A project for the AutoML course WS22/23 by Stefan Solarski at LMU.
The ImbalancedAutoMLPipeline class is in the ImbalancedAutoML.py file and it is where the most important code is. It reads hyperparameter search spaces from the configuration.py file.
The Jupyter notebook is used to run the benchmarks for the automl system, as well as the vizualizations and initial benchmarking of default parameter classifiers.
The final report explains the approaches used to tackle the problem of imbalanced learning, the experiments we conducted, the resulting pipeline, and results.
The backup folder holds results from the previous benchmark runs and saved will contain results for new future runs of the benchmarks.
Clone the repository and use pip, or another package manager, to install the requirements.
git clone https://github.com/SSolarski/automl_imbalanced.git
cd automl_imbalanced
pip install -r requirements.txt
Necessary packages are given in requirements.txt, we used Python v3.8.16.
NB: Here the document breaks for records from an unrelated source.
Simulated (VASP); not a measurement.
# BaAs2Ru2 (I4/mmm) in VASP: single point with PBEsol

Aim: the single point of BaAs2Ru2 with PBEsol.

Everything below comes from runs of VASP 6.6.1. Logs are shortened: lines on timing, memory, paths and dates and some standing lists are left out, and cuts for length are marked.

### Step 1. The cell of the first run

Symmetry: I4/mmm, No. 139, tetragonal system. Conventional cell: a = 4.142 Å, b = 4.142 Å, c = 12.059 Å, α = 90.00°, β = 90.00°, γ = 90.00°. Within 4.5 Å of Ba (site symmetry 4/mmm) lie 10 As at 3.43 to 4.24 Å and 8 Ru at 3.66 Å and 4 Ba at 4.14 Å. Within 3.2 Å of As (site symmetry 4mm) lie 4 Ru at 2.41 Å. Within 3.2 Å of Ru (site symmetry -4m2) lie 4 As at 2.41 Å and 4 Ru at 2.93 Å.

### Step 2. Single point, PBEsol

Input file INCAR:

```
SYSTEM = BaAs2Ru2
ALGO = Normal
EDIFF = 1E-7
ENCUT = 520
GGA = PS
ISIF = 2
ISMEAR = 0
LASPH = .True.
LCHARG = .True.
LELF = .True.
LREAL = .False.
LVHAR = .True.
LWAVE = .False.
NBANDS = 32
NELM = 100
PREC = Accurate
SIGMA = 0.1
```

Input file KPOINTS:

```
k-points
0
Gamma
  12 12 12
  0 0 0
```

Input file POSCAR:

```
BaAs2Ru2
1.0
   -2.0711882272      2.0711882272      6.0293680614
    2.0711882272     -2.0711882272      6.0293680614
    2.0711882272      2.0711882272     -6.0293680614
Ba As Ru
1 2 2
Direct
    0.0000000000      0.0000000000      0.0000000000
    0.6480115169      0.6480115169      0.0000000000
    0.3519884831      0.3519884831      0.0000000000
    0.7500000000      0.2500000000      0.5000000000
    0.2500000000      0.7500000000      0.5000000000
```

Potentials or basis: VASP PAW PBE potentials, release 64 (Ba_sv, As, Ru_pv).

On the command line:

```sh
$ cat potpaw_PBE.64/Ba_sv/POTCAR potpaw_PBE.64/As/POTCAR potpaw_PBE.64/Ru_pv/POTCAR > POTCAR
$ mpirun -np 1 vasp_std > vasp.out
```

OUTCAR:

We used the following packages:
- pandas -> manipulating and displaying the datasets and results
- jinja2 -> improves the style of pandas dataframes
- numpy -> numerical calculations
- openml -> importing datasets from openml
- scikit-learn -> basic classifiers, pipelines and preprocessing
- imbalanced-learn -> classifiers, pipelines and preprocessing for imbalanced datasets
- xgboost -> XGBoost classifier
- scikit-optimize -> hyperparameter tuning using Bayesian optimization
- matplotlib -> visualizing performance of the automl system
- jupyter -> running Jupyter notebooks